When Jeff Wells placed a reservation for a Rivian R1T pickup in early 2019, he was one of the first in line for a truck from the Amazon-backed EV startup that at the time promised to tap in to a niche not served by other automakers.
But Wells, an accountant from Southern California, has become increasingly frustrated as he sees others, who placed their order years after him, receive trucks while he keeps waiting.
“It’s just annoying and it feels like there’s no order to how they’re doing things,” he said of Rivian.
Wells is one of dozens of reservation holders who in recent weeks have complained about unreliable delivery timelines and delays in online groups and forums.
The complaints mounted after Rivian Automotive Inc. in late April said it was changing the production sequence of vehicles, prioritizing those with specific interior and exterior color and wheel options.
“Building in few build combinations reduces complexity with our suppliers and in the plant and allows us to build a greater number of vehicles,” Rivian told customers in an email.
That meant many early reservation-holders sticking with their original color preferences had their orders delayed.
Rivian in a statement to Reuters said delivery dates are not just based on the timing of a preorder, and that it was exploring new ways for customers to expedite deliveries.

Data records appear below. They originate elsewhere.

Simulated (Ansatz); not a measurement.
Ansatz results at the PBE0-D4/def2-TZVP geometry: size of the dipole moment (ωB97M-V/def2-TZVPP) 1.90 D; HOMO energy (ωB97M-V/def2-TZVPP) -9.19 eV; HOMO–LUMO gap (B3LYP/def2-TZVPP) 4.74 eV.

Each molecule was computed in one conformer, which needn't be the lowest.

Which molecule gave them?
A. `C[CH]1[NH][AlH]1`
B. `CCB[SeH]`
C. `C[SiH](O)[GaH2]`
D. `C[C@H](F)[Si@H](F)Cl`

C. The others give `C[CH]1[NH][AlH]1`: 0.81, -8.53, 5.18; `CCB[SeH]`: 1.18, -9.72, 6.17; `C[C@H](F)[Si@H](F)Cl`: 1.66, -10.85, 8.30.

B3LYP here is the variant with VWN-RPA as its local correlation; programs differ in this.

Rivian’s delivery headaches have not drawn the same attention as the California company’s slashed production plans or its messy communication of vehicle price increases, which it first announced across the board, but later scrapped for existing reservation holders following backlash. Read full story
But delivery woes could prove just as damaging.
While all automakers are struggling with global supply-chain snarls, including a semiconductor shortage and rising raw- materials costs, startups like Rivian have less room to get things right. Large investors, including Ford Motor Co. and Tiger Global Management, have offloaded Rivian stock after the post-IPO lockup period expired.